Action/Movement Programming: In programming, every player must secretly choose the next ‘n’ turns, and then each player plays their turns out according to the choices made. A game has the programming mechanic if it provides choice of actions, preferably several, with a mechanism of executing those actions such that things could go spectacularly or amusingly wrong, because the status of the game changed in ways one did not anticipate, or hoped would not happen, before the action is executed.
Alpha Player: Also called, “Quarterbacking” and “leader effect.” In a derogatory sense, it is where one player tends to take the lead and may boss others around, telling them how to play. This has been a common complaint to Cooperative games in general. In a positive sense, it can also refer to a true leader who would listen to the group and guide them to consensus, share insights, teach others to see the angles and develop a team mentality.
Ameritrash/Amerithrash: “a catchphrase for ‘American style boardgames.’ In general, this means games that emphasize a highly developed theme, characters, heroes, or factions with individually defined abilities, player to player conflict, and usually feature a moderate to high level of luck.”
Analysis Paralysis: When overanalysis and mini/maxing increase the downtime in a game beyond a desirable level. Sometimes abbreviated as AP.
Area Control: The Area Control mechanic typically awards control of an area to the player that has the majority of units or influence in that area. As such, it can be viewed as a sub-category of Auction/Bidding in that players can up their “bids” for specific areas through the placement of units or meeples.

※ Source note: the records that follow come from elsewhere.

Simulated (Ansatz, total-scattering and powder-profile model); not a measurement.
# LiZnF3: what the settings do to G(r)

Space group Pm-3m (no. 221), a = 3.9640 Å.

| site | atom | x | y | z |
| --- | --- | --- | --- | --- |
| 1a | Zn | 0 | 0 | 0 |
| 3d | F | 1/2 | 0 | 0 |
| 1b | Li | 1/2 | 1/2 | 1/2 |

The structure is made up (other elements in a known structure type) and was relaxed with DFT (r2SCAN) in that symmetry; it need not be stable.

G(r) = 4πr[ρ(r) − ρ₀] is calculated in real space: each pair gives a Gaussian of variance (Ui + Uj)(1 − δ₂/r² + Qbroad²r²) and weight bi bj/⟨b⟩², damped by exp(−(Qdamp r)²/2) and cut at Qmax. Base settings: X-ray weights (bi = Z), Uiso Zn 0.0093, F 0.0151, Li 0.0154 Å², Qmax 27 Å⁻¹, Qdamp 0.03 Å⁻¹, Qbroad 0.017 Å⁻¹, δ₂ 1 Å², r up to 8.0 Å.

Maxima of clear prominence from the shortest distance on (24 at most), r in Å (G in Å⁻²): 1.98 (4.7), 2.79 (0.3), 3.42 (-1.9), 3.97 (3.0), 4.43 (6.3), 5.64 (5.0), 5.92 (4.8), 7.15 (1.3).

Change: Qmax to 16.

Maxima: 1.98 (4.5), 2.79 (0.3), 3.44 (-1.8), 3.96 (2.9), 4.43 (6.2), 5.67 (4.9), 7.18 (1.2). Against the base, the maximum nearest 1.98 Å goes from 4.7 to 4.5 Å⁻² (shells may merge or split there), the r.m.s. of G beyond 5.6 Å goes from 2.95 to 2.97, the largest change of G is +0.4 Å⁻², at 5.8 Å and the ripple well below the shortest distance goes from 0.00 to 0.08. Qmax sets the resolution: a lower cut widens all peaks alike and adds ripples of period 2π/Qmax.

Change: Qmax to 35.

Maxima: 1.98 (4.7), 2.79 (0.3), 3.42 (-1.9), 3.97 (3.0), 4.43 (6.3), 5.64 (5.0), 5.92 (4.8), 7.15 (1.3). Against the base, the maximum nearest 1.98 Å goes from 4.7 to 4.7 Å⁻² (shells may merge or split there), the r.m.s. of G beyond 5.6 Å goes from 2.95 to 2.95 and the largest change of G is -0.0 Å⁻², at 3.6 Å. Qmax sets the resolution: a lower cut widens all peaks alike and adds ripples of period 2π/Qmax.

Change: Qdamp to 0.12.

Balance: 1. The way in which elements of a game are equalized relative to each player. Often balance is established by giving all players similar starting positions and maintained by using mechanisms to hurt the apparent leader or help the likely loser.
2. The state of a game where equally skilled players have a roughly equal chance of winning the game regardless of starting position, turn order, etc. Does not imply equality between the sides–a game like Ogre, where one side has a single huge tank vs. a side with many small ones can be considered balanced if both sides have an equal chance of winning.
3. To modify the opening setup of a game in order to create a more equal starting position. Bidding for sides is a common way of balancing a game.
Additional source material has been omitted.